AIM: start

SUN, 08 APR 2001 23:28:32 GMT

Croatia and Milosevic's Arrest

AIM Zagreb, April 6, 2001

Although nobody will admit it, Croatia is extremely surprised how smoothly the arrest of Milosevic has gone. Just recently half of Croatia was blocked because of the arrest of a single Croatian general, and the Serbs did not manage to organise real demonstrations even for the first among the criminals. The few hundred pathetic persons who were on guard in Dedinje do not seem to be even worth mentioning.

Croatia has welcomed Milosevic's arrest unanimously, of course. President of the Republic, Stjepan Mesic, has immediately, in a special statement, praised the resoluteness, as he said, of the authorities in Belgrade and expressed his conviction that they were also aware that Milosevic would necessarily end up in a courtroom in The Hague.

In all reactions in Croatia it is stressed that Milosevic must answer in The Hague for war crimes, too. But concerning everything else there are differences in the state leadership. Some express certain reservation towards the moves of the authorities in Belgrade judging that they are insufficient or even feigned, others claim that the trial in Belgrade is just the first step on Milosevic's road of no return, as it was put.

Foreign Minister Tonino Picula, for instance, underlines that former Yugoslav president cannot be indicted only for financial embezzlement and election fraud and expresses fear that "his arrest does not necessarily mean that he will actually be brought to justice". Picula bases his skepticism on the argument that there are other persons live undisturbed in Serbia although they are indicted for war crimes, like for example the Vukovar three - Sljivancanin, Mrksic and Radic.

The radical variant of this skeptic group is represented by deputy chairman of the Assembly Zdravko Tomac who hurried with the judgement that the turmoil about Milosevic's arrest was just a big show for the international community. Just a few hours before the column of vehicles rushed down from Dedinje to the Belgrade jail he declared that the conflict around Milosevic's villa was a part of the scenario meant to suggest to the world that the arrest of former president of Yugoslavia would destablise Serbia, and that extradition to the Hague would cause a civil war.

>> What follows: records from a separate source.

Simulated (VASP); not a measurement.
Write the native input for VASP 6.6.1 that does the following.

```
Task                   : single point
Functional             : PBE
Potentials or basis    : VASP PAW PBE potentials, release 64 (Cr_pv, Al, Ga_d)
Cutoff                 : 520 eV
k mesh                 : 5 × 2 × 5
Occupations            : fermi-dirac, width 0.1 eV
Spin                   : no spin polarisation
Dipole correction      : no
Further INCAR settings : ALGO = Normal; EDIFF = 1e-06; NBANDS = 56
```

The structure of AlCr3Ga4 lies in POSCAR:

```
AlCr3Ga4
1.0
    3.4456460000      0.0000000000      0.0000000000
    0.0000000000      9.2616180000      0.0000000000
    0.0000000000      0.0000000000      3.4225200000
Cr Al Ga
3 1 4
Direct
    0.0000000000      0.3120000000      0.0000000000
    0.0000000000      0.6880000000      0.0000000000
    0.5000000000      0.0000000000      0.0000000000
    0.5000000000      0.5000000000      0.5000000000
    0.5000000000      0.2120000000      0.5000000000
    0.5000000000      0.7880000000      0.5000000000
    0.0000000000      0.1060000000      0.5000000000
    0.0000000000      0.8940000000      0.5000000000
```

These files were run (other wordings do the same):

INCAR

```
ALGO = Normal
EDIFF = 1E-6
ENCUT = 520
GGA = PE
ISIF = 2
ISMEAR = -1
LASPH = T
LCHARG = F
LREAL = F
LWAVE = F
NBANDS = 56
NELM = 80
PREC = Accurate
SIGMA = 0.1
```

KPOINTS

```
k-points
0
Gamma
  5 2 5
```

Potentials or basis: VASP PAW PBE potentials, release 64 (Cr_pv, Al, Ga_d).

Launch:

President Mesic claims that the arrest and the trial to Milosevic in Belgrade are just his first step on the road to the Hague Tribunal. "It is a tactical manoeuvre. The authorities in Serbia wish to sentence him for crime and election fraud, and when they discredit him sufficiently they will extradite him to the Hague Tribunal", said Mesic adding that after Milosevic's arrest it would be easier to punish all war crimes.

Croatian politicians also stress that Belgrade must square accounts not only with the former leader, but also with the project of Greater Serbia. Some, slightly condescendingly, note that that it was easier to overthrow Milosevic than his policy. Prime Minister Racan declared: "The confusion about the arrest of former Yugoslav president shows that it was easier to remove Milosevic from power than remove Serbia from his policy".

Milosevic's confession that he had financed arming of the Serbs in Croatia and in Bosnia & Herzegovina caused great surprise. Croatian foreign ministry reacted to this with the statement that Milosevic's confession on "financing aggression did not surprise anybody in Croatia". "The victims knew from the very first day that they were victims of the project of creation of Greater Serbia", it stands in the statement of the Ministry of Foreign Affairs and it is concluded that Milosevic's confession "accelerates and alleviates the need of his extradition to the Tribunal in the Hague as quickly as possible". Legal experts stress that Milosevic's statement is "quite amazing" because it is "a direct and powerful evidence on his involvement in war developments in Croatia and B&H". "Aggression against Croatia is definitely acquiring international character", lawyers say and add that "after Milosevic's confession payment of war reparation to Croatia is becoming a realistic possibility".

Milosevic's accommodation behind bars can be considered as the definite end of the war. At the same time it is a proof that justice - even when it is so terribly slow like in this case - is after all accessible. Time is coming when the war leaders will have to render account in public, first for embezzlement, then for war crimes. Milosevic's trial opens the possibility of quicker and uncompromising punishment of all those who deserve it. For Croatia this means that in a foreseeable future the perpetrators of the crimes in Vukovar and Dubrovnik will probably appear in the Tribunal, but also that from now on in the cooperation with the Hague Tribunal Zagreb will not be able to find excuse by comparison with the bad example of Belgrade.

Apprehending of Milosevic could mean the end of an easy-going period for Croatia during which, without much effort, Zagreb was considered superior to all the others in the unstable region. Belgrade has significantly reinforced its position now. In this sense the interview of American Ambassador in Belgrade, William Montgomery given to a Zagreb weekly, is indicative, since it swarms with compliments to the new Belgrade administration and their courage and resoluteness to arrest Milosevic. By insisting on the extradition of the arrested Milosevic to the Hague Tribunal Croatia is probably trying to suggest that things in Belgrade are not exactly what the international community would like them to be. But such comments often make the impression that Zagreb is trying to teach Belgrade a lesson, as if Zagreb knows all the answers when democracy is concerned and it can therefore minimise the volume of changes in other states.

Certain independent newspaper analysts note that Croatian leaders know only too well from their own experience that it was easier to overthrow Tudjman and the Croat Democratic Community (HDZ) than Tudjmanism. After the departure of Tudjman and the defeat of HDZ in the elections, their policy has not been definitely defeated. Croatia is very slowly and with difficulties breaking away from their embrace. That is why it is not at all realistic to expect that Serbia will get rid of Milosevicís policy overnight. It is also observed that Zagreb has no right to reproach Belgrade that it is not enough to try Milosevic as a common criminal. Even if it were just initiating proceedings for criminal undertakings of the recent boss from Dedinje, it is much more than the Croatian authorities have done so far in their own back yard. The ruling coalition of six parties did not have the courage to take to court none of low ranking HDZ crooks even.